Wednesday, April 23, 2008

Playing My Ex's Keyboard a Journey Back to First Music

So, as my first husband emptied out the house we were married in after its recent sale, he offered me a keyboard he'd bought his current wife that she no longer wanted. It's a convoluted way to start this story, except to set the emotional context and to get me to the point where I said yes and took it home -- the place that I now call home. I set it up in my dining room -- with its big table and expensive chairs we hardly ever use, and with my relatively new, upright hutch with its glass doors and inside lighting, the hutch that symbolizes, as I've written here before, my perceived ascension to full adult womanhood. It seems right to me to have the keyboard in a room devoted to womanhood; if I had not turned into a heathen and left the church as soon as possible, defying my parents' hopes for me, I might have been the kind of woman who'd play piano (and organ) on Easter Sunday, at prayer meetings, at revival meetings, and at funerals as needed.

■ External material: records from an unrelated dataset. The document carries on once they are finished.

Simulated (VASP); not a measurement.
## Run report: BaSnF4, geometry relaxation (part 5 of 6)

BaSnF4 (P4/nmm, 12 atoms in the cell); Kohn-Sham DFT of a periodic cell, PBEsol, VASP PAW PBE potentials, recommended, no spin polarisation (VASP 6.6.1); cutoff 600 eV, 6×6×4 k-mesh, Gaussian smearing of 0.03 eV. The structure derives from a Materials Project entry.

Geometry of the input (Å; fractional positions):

So I set the keyboard up there, facing the wall in the northeast corner. For ten years of my childhood -- six to 16, when my mother mercifully agreed I'd learned enough and let me quit -- I took piano lessons from a trio of long-suffering teachers; first delicate young Carol Martz, a dark-eyed beauty in Canton; then a sturdy, intelligent woman named Pat Ramsay who tried to teach me how to improvise hymns in Akron; then sweet Jesse Williamson in Coshocton, a powdery, formal old dame who wore lacy dresses and cried when I played Berceuse. I faced the wall in three different parsonages, banging away on our dark brown Estey and setting the Seth Thomas metronome dutifully at adagio or andante or larghetto depending on the piece. Looking back, I liked it. When I quit I had had enough of my daily hour on the piano bench, but I liked making music, learning the keys, working first the left hand (always awkward and plodding, a slow learner) and my spunky right, then putting them together. I had a good long reach and long fingers. But I wasn't obsessed enough or driven enough to really get every piece down. I showed up in party clothes for a few recitals, an important part of childhood, but performed unreliably positioned somewhere in the middling mediocre.

Nonetheless, sitting down now to the keyboard -- which has only six octaves, not eight -- I've been remarkably soothed and delighted by re-discovering the old patterns. My sheet music, saved over all these years in a dusty box, remains in the attic for now, so I've been playing only hymns, from an ancient Evangelical Hymnal from one of the churches of my childhood. Luckily for my neighbors, I quickly discovered the volume option, and thus I can save them from cringing at my repeated attempts to get the sharps right in "Christ the Lord is Risen to day" (labeled "Worgan 7777 -- the metrics -- with Alleluia, words by the prodigious Charles Wesley, from a 1708 tune) or handle the charming left hand in "Christ Arose," which although it's in the sharp and flat-free key of C still flummoxes me every time.

Anyway, I'm enjoying this re-emergence of an old skill. And the hymns, even to my apostate self, are fun to play. They were, after all, my very first music.

2 comments:

Anonymous said...

Off topic -- Macy, what's up with Gary's site? Money issues?

On topic sorta and it's a long story for when we meet face to face sometime in the future.

The piano figures very strongly in me splitting from the first wife lo those many years ago.

I'm not bitter about the split. I'm still bitter about the piano.

Macy Swain said...

Yeah, it has to do with how EVM got stiffed by Matt Z. from Uncommon Sense; Gary hooked his website up through them and they royally shafted him, in my view. It may take awhile to get anything up again, which is a pity -- he was getting 700 to 800 hits a month sometimes.